The first film in the “Monsterverse” cycle was Gareth Edwards’ 2014 reboot of Godzilla, which I remember as a reasonably entertaining movie but one that could have been a good deal better (it was aiming for some of the social-comment aspects of the original Gojira but part of me would have rather watched a modern-day CGI version of a Godzilla movie – and Godzilla himself appeared in only about 10 minutes of that two-hour film!) – and of which Godzilla, King of the Monsters turned out to be a direct sequel. It begins in a burned-out San Francisco following Godzilla’s attack on the city at the end of the Edwards film, and it continues from there with the human conflict between divorced couple Mark (Kyle Chandler) and Emma (Vera Farmiga) Russell. Both of them have “Dr.” in front of their names, indicating that they’re scientists, but they end up not only physically separated but on opposite sides of a great debate over whether MONARCH should continue to keep the monsters contained or use Emma’s super-invention, a sound generator called “Orca” that will summon the monsters, to turn them loose. Emma is nominally the captive of Alan Jonah (Charles Dance) – note the symbolism of his last name – a renegade deep ecologist who’s become convinced that in order for the world to survive, the human race must either become extinct or at least be severely reduced in population size and influence so the rest of the natural world can recover from the years of wars, faminss, pestilences and deaths we have inflicted on it. Jonah has seized on the “Titans” as his way of bringing about the near-extinction of the human race and the recovery of the world under their dominance, and at first Emma – like Dr. Zarkov in the Flash Gordon serials and his counterparts in the competing entries from Republic – seems to be going along reluctantly because Jonah is holding Emma’s and Mark’s daughter Madison (a quite remarkable young-teen actress named Millie Bobby Brown who actually turns in the best performance among the human characters!) hostage. But eventually Emma becomes a true believer in Jonah’s cause.

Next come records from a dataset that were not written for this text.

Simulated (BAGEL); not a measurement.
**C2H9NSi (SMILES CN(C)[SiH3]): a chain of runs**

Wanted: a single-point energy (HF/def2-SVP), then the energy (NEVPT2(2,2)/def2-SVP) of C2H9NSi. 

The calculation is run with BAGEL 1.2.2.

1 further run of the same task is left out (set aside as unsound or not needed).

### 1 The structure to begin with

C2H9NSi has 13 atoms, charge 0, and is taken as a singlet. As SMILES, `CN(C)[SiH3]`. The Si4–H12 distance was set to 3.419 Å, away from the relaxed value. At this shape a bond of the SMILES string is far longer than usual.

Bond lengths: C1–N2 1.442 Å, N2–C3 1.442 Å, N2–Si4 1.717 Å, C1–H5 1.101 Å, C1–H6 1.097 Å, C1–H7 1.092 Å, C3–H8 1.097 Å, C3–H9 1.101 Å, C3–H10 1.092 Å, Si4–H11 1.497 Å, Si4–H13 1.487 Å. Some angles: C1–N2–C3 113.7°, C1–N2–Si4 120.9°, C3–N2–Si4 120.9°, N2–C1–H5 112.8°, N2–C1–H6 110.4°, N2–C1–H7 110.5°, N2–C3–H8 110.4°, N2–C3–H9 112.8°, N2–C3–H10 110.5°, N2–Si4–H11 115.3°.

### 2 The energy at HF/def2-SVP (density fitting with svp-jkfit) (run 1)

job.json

The film cuts back and forth between the mobile lab installation Jonah is working from and the other one in which the MONARCH establishment is attempting to control the monsters and get them back in their world-spanning containment centers – environments that look so similar we don’t really know which is which until we see which set of people is inhabiting which. This isn’t that much of a plot, but at least it is a plot and we don’t have the sense we sometimes got from Kong: Skull Island that the movie was simply an excuse to copy war-movie clichés and stick bits of monster action in between them. Surprisingly for a film that was intended as a big summer blockbuster, Godzilla: King of the Monsters is actually an auteur film, the auteur being Michael Daugherty, who not only directed (and got a possessory credit – “A Film by Michael Daugherty”) but also co-wrote both the story and the script (Max Borenstein gets co-credit for the story and Zach Shields co-credits for both the story and the actual screenplay). It also includes some nicely done references to the first Godzilla film, Gojira, which featured a Japanese scientist character named Dr. Ishiro Seriwaza (played here by familiar Japanese actor Ken Watanabe). In the original Gojira Dr. Seriwaza invented a super-bomb called the “oxygen destroyer” that would eliminate all life within a two-mile radius and flew a kamikaze mission into Gojira to explode the bomb inside him and thus destroy him. In this one Dr. Serizawa has also invented the “oxygen destroyer” and the good guys at MONARCH try to use it to destroy Mothra, Rodan and the three-headed flying monster Ghidorah (also introduced in a 1964 Toho production that was released in the U.S. as Monster Zero, with faded U.S. star Nick Adams spliced in the way Raymond Burr was in the U.S. release of the original Godzilla) after having already mortally wounded Godzilla and sent him to the depths of the “inner Earth” from which the monsters originally came.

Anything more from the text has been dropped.